Comparison of Other Models:
Least Squares, PCR, and PLS have the same MSE, indicating that dimensionality reduction or the lack of regularization does not yield a performance improvement over the standard linear regression model in this case.
Lasso Regression performed similarly to the least squares model, suggesting that variable selection didn’t significantly improve the model’s performance for this data.
# Load necessary libraries and the Boston dataset
library(MASS)
##
## Attaching package: 'MASS'
## The following object is masked from 'package:ISLR2':
##
## Boston
library(leaps)
library(glmnet)
library(pls)
# Load the Boston data
data("Boston")
# Split the data into training and test sets
set.seed(1)
train_index <- sample(1:nrow(Boston), size = 0.7 * nrow(Boston))

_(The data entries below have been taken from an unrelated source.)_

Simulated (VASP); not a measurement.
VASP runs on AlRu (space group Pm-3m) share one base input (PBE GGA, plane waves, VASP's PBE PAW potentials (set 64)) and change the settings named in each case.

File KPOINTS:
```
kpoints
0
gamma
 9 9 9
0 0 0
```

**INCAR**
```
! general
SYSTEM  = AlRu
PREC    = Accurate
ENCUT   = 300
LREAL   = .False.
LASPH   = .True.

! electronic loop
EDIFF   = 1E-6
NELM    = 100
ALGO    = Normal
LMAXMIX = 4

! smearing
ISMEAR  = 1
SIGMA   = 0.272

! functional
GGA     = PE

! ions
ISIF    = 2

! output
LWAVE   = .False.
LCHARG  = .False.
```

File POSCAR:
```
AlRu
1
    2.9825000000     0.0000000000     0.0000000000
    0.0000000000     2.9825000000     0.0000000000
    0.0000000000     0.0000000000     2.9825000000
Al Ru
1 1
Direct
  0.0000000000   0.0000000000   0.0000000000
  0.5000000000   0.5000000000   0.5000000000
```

train_data <- Boston[train_index, ]
test_data <- Boston[-train_index, ]
# Prepare the response variable (crim) and predictors
y_train <- train_data$crim
x_train <- model.matrix(crim ~ ., train_data)[, -1] # Remove intercept
y_test <- test_data$crim
x_test <- model.matrix(crim ~ ., test_data)[, -1] # Remove intercept
# Perform best subset selection
best_subset <- regsubsets(crim ~ ., data = train_data, nvmax = 13)
best_subset_summary <- summary(best_subset)
# Plot the model selection criteria (Cp and BIC)
par(mfrow = c(1, 2))
plot(best_subset_summary$cp, xlab = "Number of Variables", ylab = "Cp", type = "l")
plot(best_subset_summary$bic, xlab = "Number of Variables", ylab = "BIC", type = "l")
# Best model according to BIC
best_model_idx <- which.min(best_subset_summary$bic)
best_subset_model <- coef(best_subset, id = best_model_idx)
cat("Best Subset Model with BIC has the following coefficients:\n")
## Best Subset Model with BIC has the following coefficients:
print(best_subset_model)
## (Intercept) rad black lstat
## 0.95384519 0.43521730 -0.01310151 0.24416589
# Now, manually make predictions using the selected model
# Select the predictor variables used in the best model
selected_vars <- names(best_subset_model)[-1] # Exclude intercept
x_test_selected <- test_data[, selected_vars]
# Add intercept to the prediction
pred_best_subset <- as.matrix(cbind(1, x_test_selected)) %*% best_subset_model
# Calculate the test MSE
test_mse_best_subset <- mean((y_test - pred_best_subset)^2)
cat("Test MSE for Best Subset Selection:", test_mse_best_subset, "\n")
## Test MSE for Best Subset Selection: 61.86531
# Fit a ridge regression model using cross-validation to choose lambda
ridge_model <- cv.glmnet(x_train, y_train, alpha = 0)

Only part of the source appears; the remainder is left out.